FIGC chief Carraro quits
The Federation chief has come under increasing pressure to stand down as a result of the telephone interception allegations which has brought into question the credibility of the Italian game. Although Carraro pledged that the “sporting justice system would act quickly and with vigour” with regard to the issue, he has this evening thrown in the towel. “The Federation’s commitment in the coming days and months are so many and large that it will need a management that is fully able to fulfill its functions and concentrate on itself,” he stated.
The FIGC official made the decision to quit after holding talks with Gianni Petrucci and Raffaele Pagnozzi, two leading figures of CONI – Italy’s Olympic Committee.
Carraro’s decision to step down, which he was set to do later this year anyway, has seen Vice-President Giancarlo Abete automatically promoted to the top job.
This latest development hasn’t exactly shocked the Italian public, neither has it come as a surprise to League President Adriano Galliani. “Franco Carraro’s resignation is a courageous act and doesn’t come as a surprise to people who know him, like I know him,” he stated this evening. “Italian football has the need to continue with a President like him, capable, intelligent. For this motive it is my personal hope that he reconsiders his decision.”
The Federation are about to start their enquiry into a number of telephone calls which were intercepted by Turin magistrates between some prominent figures of authority in the Italian game, but not directly involving Carraro. He’s decided to walk given the FIGC’s sluggish reaction to the outrage, seeing as they sat on the relevant documents for two months before they were leaked to the national Press.

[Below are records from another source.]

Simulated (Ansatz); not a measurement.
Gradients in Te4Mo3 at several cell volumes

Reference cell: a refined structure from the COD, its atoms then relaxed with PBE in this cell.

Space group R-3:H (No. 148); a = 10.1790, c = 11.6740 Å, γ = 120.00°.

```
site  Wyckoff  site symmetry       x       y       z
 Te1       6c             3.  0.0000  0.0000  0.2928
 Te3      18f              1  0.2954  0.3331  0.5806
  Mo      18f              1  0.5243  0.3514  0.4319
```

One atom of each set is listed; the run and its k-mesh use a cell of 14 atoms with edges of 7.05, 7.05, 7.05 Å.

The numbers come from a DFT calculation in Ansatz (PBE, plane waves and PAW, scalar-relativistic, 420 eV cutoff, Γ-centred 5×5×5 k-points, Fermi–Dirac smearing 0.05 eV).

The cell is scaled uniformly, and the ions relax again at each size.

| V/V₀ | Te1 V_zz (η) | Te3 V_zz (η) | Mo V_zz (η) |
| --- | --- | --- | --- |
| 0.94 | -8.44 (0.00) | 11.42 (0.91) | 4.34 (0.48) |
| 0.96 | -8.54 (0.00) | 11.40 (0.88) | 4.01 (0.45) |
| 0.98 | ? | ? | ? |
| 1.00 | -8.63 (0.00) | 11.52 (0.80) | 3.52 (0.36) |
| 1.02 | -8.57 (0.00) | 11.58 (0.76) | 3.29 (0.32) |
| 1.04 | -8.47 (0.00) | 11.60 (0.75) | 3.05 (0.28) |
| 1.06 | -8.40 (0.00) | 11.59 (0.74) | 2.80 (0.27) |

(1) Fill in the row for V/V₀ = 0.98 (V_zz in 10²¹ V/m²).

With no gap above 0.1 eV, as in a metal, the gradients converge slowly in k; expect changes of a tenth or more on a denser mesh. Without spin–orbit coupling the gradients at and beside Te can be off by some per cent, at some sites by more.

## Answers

The scandal has somewhat overshadowed the conclusion to the Serie A season and there are calls for calcio to make a fresh start. “I want a radical system change,” stated Players’ Association President Sergio Campana. “We have the right to request that justice is done speedily and the appropriate sanctions are in proportion with the acts committed. The Federation has the necessity to give football credibility again.”